Fear of the truth
A contract has been taken out to kill a public servant. His crime? Persuading key witnesses to give evidence that helped convict a gang of thugs who beat a teenage boy to death. But this is not Sicily or the Bronx – it’s Bermondsey, south London. Chris Arnot meets up with Simon Hughes, the Lib – Dem MP who has been targeted by local gangsters
Simon Hughes arrives alone and on foot. For the first time in over three months, the MP for North Southwark and Bermondsey, in south-east London, is not being ferried around in a bullet-proof car by officers from the Special Branch. This is the kind of protection normally afforded to past and present prime ministers and secretaries of state for Northern Ireland (Mo Mowlam apart) rather than Liberal Democrat home affairs spokesmen. But since the end of October, Hughes has had to live with the knowledge that a pounds 10,000 contract has been taken out on his life.
‘One of my friends said he thought it was offensively cheap,’ he says as we settle down in a coffee shop near Westminster Abbey. But his levity can’t quite play down the shocking nature of this case. A democratically elected member of the British parliament is still under threat of being killed – not by political terrorists or religious fanatics, but by gangsters within his own constituency.
His ‘crime’, in their eyes, was to persuade key witnesses to give evidence in the case of 17-year-old Jamie Robe, who was beaten to death by a gang from the Osprey estate, Rotherhithe, in August 1997. Three of Robe’s assailants were jailed for life in November 1999.
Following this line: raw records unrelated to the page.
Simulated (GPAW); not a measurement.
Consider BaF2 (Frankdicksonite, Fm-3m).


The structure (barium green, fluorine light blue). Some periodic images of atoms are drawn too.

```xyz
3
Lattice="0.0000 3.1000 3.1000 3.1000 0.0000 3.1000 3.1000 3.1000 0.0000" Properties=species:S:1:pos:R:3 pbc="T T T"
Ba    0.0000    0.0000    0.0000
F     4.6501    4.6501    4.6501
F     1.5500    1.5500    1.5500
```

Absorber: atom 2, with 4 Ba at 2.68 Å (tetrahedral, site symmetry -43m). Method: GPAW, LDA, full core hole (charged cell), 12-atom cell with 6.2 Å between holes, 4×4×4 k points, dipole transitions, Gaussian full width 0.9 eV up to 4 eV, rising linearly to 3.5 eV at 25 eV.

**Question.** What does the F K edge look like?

The intervening two years provided a chilling example of wide-scale witness intimidation and the cost to the public purse of ensuring that the criminal justice system is allowed to take its course. About 20 people had to be moved away from their homes by the Metropolitan police’s witness protection unit – one of eight nationwide with powers to provide new homes, new identities, new jobs and, in some cases, new schools for witnesses’ children.
Hughes refused to move away from his constituency, but he did accept police advice on other matters. ‘Instead of holding my surgeries in the main thoroughfare of a shopping centre, we had to move inside a shop so the entrance can be watched,’ he says. ‘And I could no longer go to meetings in crowded bars.’
The coffee shop in Westminster is comparatively quiet on this Saturday morning and we have been able to walk here apparently unobserved. ‘They let me out on my own now,’ Hughes cheerfully proclaims. But the police still take the threat seriously enough to maintain a round-the-clock guard on his office and the home he shares with his girlfriend. ‘We’re dealing with the sort of people who wouldn’t find it difficult to get someone to do a shooting or a stabbing for them,’ Hughes concedes, ruefully.
Indeed, it was the knowledge that he has lived for 15 years in a part of London where a high number of attacks are never resolved that persuaded him to use his influence to try to break through the enforced silence on the Osprey estate and surrounding area. ‘A friend’s son was killed and nobody was charged,’ he says. ‘I saw the trauma that that caused and it made me determined that, if it happened again, we would do better. We must make sure that people are brought to book. Otherwise we’re just going to have anarchy.’
Ironically, it was two days after he had been appointed his party’s spokesman on home affairs that his all-too-personal lesson in witness intimidation came home to roost. ‘I’d just gone to bed, absolutely knackered, when my pager went off at about 2.15,’ he recalls. ‘It was the parliamentary security service telling me they’d received a threat to me and regarded it as serious. They told me they’d be with me as soon as they could. It turned out to be about 20 minutes, although it seemed longer. I was on my own that night, so I got up, made a cup of tea and hoped to goodness that if the people who were after me got here before the police, I’d be more quick-witted than they were.’
The court case had finished the previous day. But only on the eve of the trial did the judge confirm that witnesses would be able to give evidence from behind a screen while wearing balaclavas and boiler suits. Had this proviso been made known earlier, it might have eased the anguish of the key witnesses. One of them, 19-year-old Traci Broughton, had lost two stone through sheer terror.
‘There’s no reason why some procedural guarantees about the provision of screens in court shouldn’t be agreed some time before the case is heard,’ says Hughes, who persuaded Traci to speak out. ‘Also, when there’s so much jury nobbling going on, why does the jury have to sit directly in the view of the public gallery?’
As for witness protection, Hughes believes there should be a nationwide scheme ready to offer alternative housing and employment to key witnesses. ‘Also business relocation costs,’ he adds, conscious that the other two key witnesses in the Jamie Robe case were Turks running a kebab shop. ‘As it is,’ he says, `it’s taking a lot of police time and they’re dependent on the good offices of local authorities. With private sector help, a few million could be made available to get the job done quickly and efficiently. I’m working up some proposals to put to Jack Straw. We’ve already had a preliminary meeting. Hopefully, there’s going to be another this side of Easter.’
The home secretary apparently has been very sympathetic to the plight of his opposite number on the Lib-Dem benches. Whether he’ll be sympathetic to funding a national scheme for witness protection and changing the lay-out of court rooms remains to be seen.
One thing’s for sure: Simon Hughes has more reason than most for being aware of the cost to society of the alternative – a steady increase in the number of court cases that collapse because witnesses to violent crime are too frightened to stand up and say publicly what they saw.